Register your Repair Café
The first step is to register your Repair Café with Repair Cafe HQ in Amsterdam and download your starter kit here. The starter kit contains incredibly practical information and all sorts of materials, tips and branding to assist in setting up your Repair Café. Registering also means your Repair Café will be added to a worldwide list of Repair Cafés. You can provide a donation at any time to help to support the international Repair Cafe Foundation to continue its work.
Form a team
The most successful Repair Cafés are a collaborative effort, plus, it's far more fun if you’ve got support and can share the workload! Find other interested people to help you. You will need a team of 5 people. Assign different roles to each person, including sourcing materials, finding a venue and experts and spreading the word to the community.
You will also need to recruit volunteer organisers for the day of the Repair Café, who will pick up donated food, sign in people, set up tables, and be there to deal with logistics and spread good repair vibes on the day of the event!
Find specialists in your area
The next step is to find the right experts to lend a hand making repairs in your Repair Café! It's impossible to repair toys, printers, or hair driers without the people who know how to do it. It's also challenging to do so without some vital pieces, like power and tools.
Usually one will lead to the other. If you can hook up with the fixers in your community, chances are they will have some of the tools needed and/or point you in the right direction to locate them.

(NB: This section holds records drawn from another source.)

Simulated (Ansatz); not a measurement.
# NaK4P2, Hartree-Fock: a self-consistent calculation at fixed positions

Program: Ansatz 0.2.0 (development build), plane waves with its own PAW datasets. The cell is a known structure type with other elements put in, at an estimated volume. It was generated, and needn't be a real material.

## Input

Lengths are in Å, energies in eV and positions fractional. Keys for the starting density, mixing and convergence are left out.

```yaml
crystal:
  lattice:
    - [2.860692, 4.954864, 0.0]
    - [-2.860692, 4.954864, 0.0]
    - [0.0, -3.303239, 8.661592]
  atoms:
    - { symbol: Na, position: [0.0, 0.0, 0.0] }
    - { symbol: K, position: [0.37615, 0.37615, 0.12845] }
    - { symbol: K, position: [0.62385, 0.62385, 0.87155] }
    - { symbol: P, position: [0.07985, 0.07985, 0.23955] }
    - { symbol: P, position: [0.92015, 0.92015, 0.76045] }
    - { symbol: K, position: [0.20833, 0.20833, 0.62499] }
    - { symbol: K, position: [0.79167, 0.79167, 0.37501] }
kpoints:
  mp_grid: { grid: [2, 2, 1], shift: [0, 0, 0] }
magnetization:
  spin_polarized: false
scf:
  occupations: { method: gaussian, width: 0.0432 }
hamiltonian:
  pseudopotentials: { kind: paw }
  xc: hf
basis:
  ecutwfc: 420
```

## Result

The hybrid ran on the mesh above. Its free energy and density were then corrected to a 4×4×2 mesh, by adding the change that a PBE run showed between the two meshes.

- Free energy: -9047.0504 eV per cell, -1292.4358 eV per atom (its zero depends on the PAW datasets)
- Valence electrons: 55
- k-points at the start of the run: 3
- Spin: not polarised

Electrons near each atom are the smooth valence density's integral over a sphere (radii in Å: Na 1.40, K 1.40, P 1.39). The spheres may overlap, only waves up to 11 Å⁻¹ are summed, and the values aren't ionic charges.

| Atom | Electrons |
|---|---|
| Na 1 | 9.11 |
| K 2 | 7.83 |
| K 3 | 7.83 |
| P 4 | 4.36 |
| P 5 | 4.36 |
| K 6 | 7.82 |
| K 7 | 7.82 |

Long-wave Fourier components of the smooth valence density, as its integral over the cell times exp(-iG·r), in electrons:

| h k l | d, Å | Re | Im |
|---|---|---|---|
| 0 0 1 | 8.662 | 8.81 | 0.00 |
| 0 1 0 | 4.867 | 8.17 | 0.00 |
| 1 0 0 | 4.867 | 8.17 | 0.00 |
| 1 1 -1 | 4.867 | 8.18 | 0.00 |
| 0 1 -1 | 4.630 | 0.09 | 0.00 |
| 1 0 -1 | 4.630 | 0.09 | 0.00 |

Start small - ask you neighbours, relatives or friends who have an interest in DIY to help. Just using your own network you can go a long way in manning all the basic stations in the Repair Café.
Next, look up local Employment Services and Employment Programmes, to find people who may be retraining in electrics, carpentry, plumbing or metalwork and might be interested in volunteering their time to help out at your Repair Café. Pay a visit to craftspeople in the neighbourhood as well. You never know, a furniture maker might like to attend Repair Café as a carpenter (and advertise his own furniture workshop at the same time). Or perhaps the tailor around the corner would like to get involved. Get in touch with institutes for professional education. By taking part in Repair Café, students on various courses (technology, woodwork, fashion design) could gain additional practical experience.
Last but not least, you can try to find people through volunteer networks such as charity shops or you can approach local associations like a carpentry club, a computer club or a local Men's Shed.
Find a space
A key action in getting your Repair Café up and running is to find a venue. Repair Cafés usually take place every couple of months, for a full day.
A key principle of the Repair Café is that it should, if possible be free of charge to attend, so it’s preferable that you source the venue free of charge. Repair Café is an activity both for and by neighbours, so it's best to choose a place that is lowkey, easily accessible and in the heart of a residential area
It needs to be big enough to accommodate a large number of tables, where various repair experts can sit with visitors to repair items. They need to be big tables to have room for all the experts’ tools. Some examples of suitable venues are community, sports or church halls. You can also tap local businesses that make space available on weekends and get their employees involved all at once.
Plan your first Repair Café
Now that you have everything ready, pick a date (weekends are best) and start planning your first event!
Food provides not only the necessary energy for hard-working handy people and visitors but it's the glue that binds the community together. Make sure you have tasty donated treats lined up from local businesses or ask each of the organisers and volunteers to bring a dish of their choice.
Get the word out there! This can range from emails to your personal networks to contacting local community groups, businesses, or even your local newspaper or TV station. Make sure you publicise the kind of repairs you're prepared for. For example, if you have tailors with sewing machines, you can give the green light to visitors with clothes in need of stitching.
From active participants eager to learn how to fix their own things all the way to people who just want to get their toaster toasting again, expect to accommodate a whole spectrum of people. There will be a lots of neighbours to meet and stories to share. Enjoy the day, take lots of photos and then start planning the next Repair Café!